Monday, Jan. 15, 1979
Tying the Sino-American Knot
Fireworks, protests and a solemn call for peace
Peking last week celebrated the advent of Sino-American relations with soda pop, champagne toasts, demands for free speech and freer sex, and a binge of disco dancing--most of which, as the Chinese have been quick to learn, goes better with Coke. Thanks to the time difference between the capitals of the two nations, Peking got a 13-hour head start on normalization over Washington. Vice Premier Teng Hsiao-p'ing launched the New Year's Day occasion with a solemn call for world peace. As fireworks exploded outside the U.S. liaison office in Peking, Teng raised a glass of California champagne to Leonard Woodcock, the chief of the American mission, who is expected to be named the first U.S. Ambassador to the People's Republic. In an elaborate toast, the husky-voiced Vice Premier said, "I feel certain that the far-reaching influence the establishment of diplomatic relations between our two countries exerts upon the defense of world peace will become more and more evident with the passage of time."

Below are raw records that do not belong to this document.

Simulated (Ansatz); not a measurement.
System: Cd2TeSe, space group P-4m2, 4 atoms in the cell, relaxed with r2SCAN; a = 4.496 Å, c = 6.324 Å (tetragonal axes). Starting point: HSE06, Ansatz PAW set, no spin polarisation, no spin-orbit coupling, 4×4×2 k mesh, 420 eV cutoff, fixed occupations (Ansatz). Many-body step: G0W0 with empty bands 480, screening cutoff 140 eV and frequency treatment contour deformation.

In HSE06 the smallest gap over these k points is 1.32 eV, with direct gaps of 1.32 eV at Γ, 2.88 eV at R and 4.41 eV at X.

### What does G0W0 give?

In Washington, the ceremony mirroring the activities in Peking took place in China's liaison office on Connecticut Avenue. One eye popper for the 500 guests was an American flag that the Chinese had tacked on the wall--but backward, its stripes pointed to the left. Unruffled by this bizarre display, Vice President Walter Mondale rejoiced over "the dawn of a new and bountiful era" and hailed China as "a key force for global peace." In response, Ch'ai Tse-min, head of the Chinese mission, declared that the new Sino-American ties would serve to "combat the expansion and aggression of hegemonism"--a reference to the Soviet Union. Exhilarated by the festivities, National Security Adviser Zbigniew Brzezinski, who had long urged U.S. recognition of Peking, threw his arms around Ch'ai.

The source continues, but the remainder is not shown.